AFAP was engaged by Toyota and OCP to help develop the Kenya market with an eye towards regional markets in East Africa.
Kenya is the most “open” market in East Africa. It has volume that is attractive to international investment. It is a gateway to Uganda and Rwanda. On average there is between $130 and $180 per ton margin build up through the fertilizer distribution channel in Kenya. It is multi-layered. The whole issue of crop-specific fertilizers is of interest to many to increase food security and farmer return on investment. Importantly, it is also at a significant point for those in the value chain to differentiate services.
- Toyota, in its diversification strategy to introduce a new blending plant, engaged AFAP develop its strategy
- AFAP assisted Toyota to build capacity of nationals’ staff and to engage the community.
- Toyota has set up research and learning facilities with Moi University and the University of Eldoret. JICA supported this, supplying laboratory equipment to allow analysis of soils and fertilizer collaborative research programs were set up under the guidance of IFDC initially. The universities will do new product development and research suitable for high supervision.
- Toyota to would lever its extensive vehicle and farm machinery distribution network.

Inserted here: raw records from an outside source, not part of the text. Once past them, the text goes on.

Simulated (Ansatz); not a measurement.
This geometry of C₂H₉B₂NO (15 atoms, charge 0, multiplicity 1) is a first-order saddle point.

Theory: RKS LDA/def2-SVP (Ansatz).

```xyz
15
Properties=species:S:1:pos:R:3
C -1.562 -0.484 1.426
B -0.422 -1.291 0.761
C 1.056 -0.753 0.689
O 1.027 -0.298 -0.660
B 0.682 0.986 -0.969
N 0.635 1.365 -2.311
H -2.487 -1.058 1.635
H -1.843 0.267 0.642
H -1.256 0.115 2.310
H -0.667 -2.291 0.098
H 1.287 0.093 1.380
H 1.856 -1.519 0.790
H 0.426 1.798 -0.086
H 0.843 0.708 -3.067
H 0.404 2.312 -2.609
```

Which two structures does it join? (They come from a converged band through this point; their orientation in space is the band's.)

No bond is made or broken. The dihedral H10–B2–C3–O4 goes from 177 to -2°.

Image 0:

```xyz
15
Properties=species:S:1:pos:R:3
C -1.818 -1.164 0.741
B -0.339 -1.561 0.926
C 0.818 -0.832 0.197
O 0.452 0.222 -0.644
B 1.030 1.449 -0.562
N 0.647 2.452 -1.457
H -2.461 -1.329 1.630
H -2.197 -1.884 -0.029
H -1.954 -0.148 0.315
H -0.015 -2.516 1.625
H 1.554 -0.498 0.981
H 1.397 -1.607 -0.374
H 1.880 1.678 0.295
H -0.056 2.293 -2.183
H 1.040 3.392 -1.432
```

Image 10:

- AFAP, IFDC and IPNI worked well as a team to provide assistance to Toyota.
- AFAP “program managed” the implementation – weekly meetings with all parties.
- Toyota engaged 20 field staff comprising agronomists and other relevant specialists, and in 2017 will largely do all the trial development with technical guidance from IFDC.
- OCP had identified Kenya as an entry point in East Africa. In 2013/14, IFDC and AFAP helped develop its market entry strategy.
OCP established offices in Nairobi in 2016 with a staff component of nine people. It has plans to build a blending plant after the government of Kenya accepted blends.
OCP put these plans on hold when the Kenyan Bureau of Standards (KEBS) chose to review the cadmium levels in imported phosphates from 30 ppm cadmium (Cd) to 17 ppm Cd, which would have excluded OCP product.
AFAP was requested to provide evidence on impact of such a policy shift, AFAP presented information on latest science on Cd in Europe showing no adverse effect with Cd levels in OCP fertilizer. It also provided information showing pineapple contamination in 2006 came from contaminated zinc sulfate from China – not OCP fertilizer as was claimed.
OCP has signed a deal with the Rwandan government to build a blending plant in Rwanda. AFAP has provided technical support in the design and needs of the plant.
In Kenya the following is of relevance:
- Three international companies invested in country.
- Increased competition from new entrants. Estimates from both SABIC and Toyota suggest a reduction in wholesale prices of $15 per ton across at least 400,000 tons imported (excluding fertilizer for tea production). Toyota believes this is being passed onto most growers as the shape of the distribution channel changes. This is $6 million to all farmers. This is the first outcome in establishing a competitive market. One can expect that most farmers will have an increase in return on investment over the next couple of years and increase in fertilizer usage as return on investment rises. This to be tracked at farmer level to observe the impact of price reduction to productivity and return on investment.
- There is an increase in capacity building activities in the fertilizer value chain – all suppliers launched their own agronomic sales teams and Toyota is even supporting building capacity at university level.
- All entrants are looking for competitive positioning.
- ETG would also like to leverage their agronomic expertise within their South African subsidiary Kynoch, which was recently bought by ETG, and which has large number of qualified agronomists.
- The development in Kenya is being looked at by most East African countries and the progress is rapid. According to the AFAP country manager in Tanzania and the chairman of the Tanzanian Fertilizer Regulatory Authority (TFRA), the government will change its regulations within the first quarter of 2017 to encourage international companies to make investments in Tanzania in the sector. Both OCP and Toyota are interested in gaining access to the Tanzania market if these changes are affected.
- The AFAP cadmium report has been used to support change in Rwanda and Tanzania.
- Toyota is also exploring opportunities in West Africa.